Israeli Prime Minister Benjamin Netanyahu gave Theresa May a frightening account during their meeting of the threat posed by Iranian aggression to Israel and everybody else. In Mr Netanyahu’s eyes, Iran is a much more dangerous enemy than Isis or al-Qaeda, seeking “to annihilate Israel, it seeks to conquer the Middle East, it threatens Europe, it threatens the West, it threatens the world.”
Even by Mr Netanyahu’s standards the rhetoric sounds excessive and is probably motivated by a wish to divert attention from Israeli settlement building on the West Bank. Within a few days of Donald Trump’s inauguration as President, Israel announced the construction of a further 2,500 housing units on the West Bank. Though the Trump administration expressed mild discontent, Israel will probably be spared more vigorous protests by Washington.
Mr Netanyahu knows that senior members of the new administration have themselves been denouncing Iran in similarly apocalyptic terms as himself. On Saturday, the US Defence Secretary James Mattis called Iran “the single biggest state sponsor of terrorism in the world”, though he added that it was not necessary for the US to deploy more military forces to counter Iran. On the previous day, the US had imposed new though limited sanctions over an Iranian ballistic missile test.
Fresh Israeli settlement building on the West Bank usually provokes cries internationally that the prospect of a “two-state solution” to establish peace between Israel and the Palestinians is being eroded or destroyed. But in reality such a solution has long been dead and buried because of the disparity in political, diplomatic and military strength between the two sides. Israel has no reason to compromise and the Palestinian Authority leadership, decrepit and authoritarian, has virtually no leverage or alternative options because of its long-standing dependence on Israeli security backing.

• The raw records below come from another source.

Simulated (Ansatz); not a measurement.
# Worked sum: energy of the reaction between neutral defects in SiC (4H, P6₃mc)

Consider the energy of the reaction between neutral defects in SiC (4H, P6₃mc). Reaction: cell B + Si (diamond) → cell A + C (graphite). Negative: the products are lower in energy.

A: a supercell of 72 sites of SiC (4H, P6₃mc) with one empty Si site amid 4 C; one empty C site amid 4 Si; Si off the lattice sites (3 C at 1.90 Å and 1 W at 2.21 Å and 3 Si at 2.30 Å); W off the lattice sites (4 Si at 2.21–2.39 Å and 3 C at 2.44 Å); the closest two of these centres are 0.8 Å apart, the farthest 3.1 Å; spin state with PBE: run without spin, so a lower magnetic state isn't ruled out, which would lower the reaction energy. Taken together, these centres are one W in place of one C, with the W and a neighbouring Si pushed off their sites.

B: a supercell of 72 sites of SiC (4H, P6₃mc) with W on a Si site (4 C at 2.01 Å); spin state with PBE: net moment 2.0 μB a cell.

Israel and the Sunni Arab states of the Gulf led by Saudi Arabia are relieved to have a more sympathetic president in the White House and glad that Mr Obama has gone. The administration has adopted a much more belligerent anti-Iranian tone, but is evidently not going to tear up the deal on Iran’s nuclear programme agreed by President Obama. US policy in Iraq and Syria is directed primarily towards eliminating Isis and al-Qaeda-type groups using US and allied air power in support of local allies on the ground, notably the Iraqi armed forces in Iraq and the Syrian Kurds in Syria.
Iranian influence in the region is increasing simply because it leads what is essentially a Shia coalition of states and movements – Iraq, Syria and Hezbollah in Lebanon – that is winning the war in Syria in alliance with Russia. In Iraq, the US and Iran have long had a strange relationship which is a mixture of cooperation and rivalry. The assent of Washington and Tehran is in practice required before there is a new Iraqi prime minister.
Both Mr Netanyahu and Ms May are somewhat isolated internationally and want to take advantage of a more fluid situation in Washington under Mr Trump, but they do not know quite what direction it will take. The most important US policy decisions in Iraq and Syria are unlikely to be unstitched because they are working well and Isis is under strong pressure.
More Israeli settlement building around Jerusalem and on the West Bank undermines the idea that a “two-state solution” is feasible, but it has long been nothing more than a convenient fig leaf. A more sympathetic administration in Washington will increase pressure from the far-right inside Israel to move towards annexation of all or part of the West Bank, but real change is unlikely.